Governor Alejandro Garcia Padilla late Wednesday asserted that Puerto Ricans could continue to obtain U.S. citizenship by birth if Puerto Rico became a sovereign nation in an association with the U.S. — a status that members of his ‘Commonwealth’ party are calling “Sovereign Commonwealth.”
To back up his contention, the Governor argued that the U.S. citizenship Puerto Ricans have now was negotiated between Puerto Rico and the United States when they agreed on the Constitution of the Commonwealth government in 1952. He suggested that if it was done then, it could be done again.
Congress actually first began conferring citizenship based on birth in Puerto Rico in the 1917 Federal law for the governing of the territory. The 1950-2 process also covered provisions of that law not replaced by the territorial constitution.
There was no renegotiation of citizenship, as Garcia Padilla contended. Additionally, representatives of the president of the United States and leaders of Congress made it clear that the territory’s political status was not being changed — as it would if Puerto Rico became a nation.
Garcia Padilla made the statement five days after his Secretary of Justice, Cesar Miranda, claimed, “The grant of citizenship to Puerto Ricans is irrevocable. This is one of those situations where a later Congress cannot waive something that was previously done.”
Garcia was reacting to the contention of other “Commonwealth” party leaders that Puerto Ricans could continue to receive citizenship under “free association” (nationhood in an association with the U.S. that either nation could end).
Miranda was trying to rebut a brief filed by the U.S. Department of Justice in court which noted that the U.S. Supreme Court “has found that citizenship is not” a right in “unincorporated territories,” such as Puerto Rico, and Congress could determine whether to grant it or not grant it.
Despite Garcia’s assertion, the Obama, George W. Bush, and Clinton Administrations have all rejected the idea of granting U.S. citizenship based on birth in a nation of Puerto Rico even if the nation is temporarily associated with the U.S.
The U.S. House of Representatives and the leaders of both national political parties of the U.S. Senate committee with jurisdiction over the status of territories have also dismissed the notion.
In its court brief, the U.S. Justice Department recalled the case of the Philippines, when the U.S. territory also called “the Commonwealth” became a nation. The U.S. Supreme Court upheld the congressional withdrawal of the U.S. nationality of Filipinos alive before Filipino nationhood.
The Court explained that, if all of the people of the Philippines remained U.S. nationals under Filipino nationhood, the Philippines would not really be a nation.

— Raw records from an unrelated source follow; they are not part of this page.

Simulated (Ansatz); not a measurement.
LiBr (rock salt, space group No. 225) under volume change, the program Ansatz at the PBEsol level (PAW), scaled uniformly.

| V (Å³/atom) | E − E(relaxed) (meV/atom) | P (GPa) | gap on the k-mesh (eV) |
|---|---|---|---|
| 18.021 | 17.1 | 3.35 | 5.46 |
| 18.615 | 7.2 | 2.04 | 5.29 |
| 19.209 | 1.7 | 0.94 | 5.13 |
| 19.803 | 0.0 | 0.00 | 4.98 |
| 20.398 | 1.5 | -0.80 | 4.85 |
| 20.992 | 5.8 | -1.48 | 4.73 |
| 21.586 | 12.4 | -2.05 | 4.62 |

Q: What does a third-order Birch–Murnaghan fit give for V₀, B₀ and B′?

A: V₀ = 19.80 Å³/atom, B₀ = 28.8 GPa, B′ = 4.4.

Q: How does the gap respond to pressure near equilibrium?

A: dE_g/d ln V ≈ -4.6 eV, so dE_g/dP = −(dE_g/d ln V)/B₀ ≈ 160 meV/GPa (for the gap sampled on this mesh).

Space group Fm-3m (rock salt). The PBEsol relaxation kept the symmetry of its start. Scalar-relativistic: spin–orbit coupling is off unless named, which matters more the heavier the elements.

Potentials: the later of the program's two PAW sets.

The only statuses under which Congress cannot stop granting U.S. citizenship are statehood and incorporated territory status. An “incorporated territory” is a permanent part of the U.S. — instead of a possession, as Puerto Rico is — and will definitely become a State.
The U.S. Justice Department also made this clear in its court brief strongly opposing a claim that residents of the territories that have not been made parts of the U.S., “unincorporated territories,” are citizens by virtue of the Constitution of the U.S. — as maintained by Garcia’s ‘Commonwealth’ party — instead of by laws that can be more easily changed.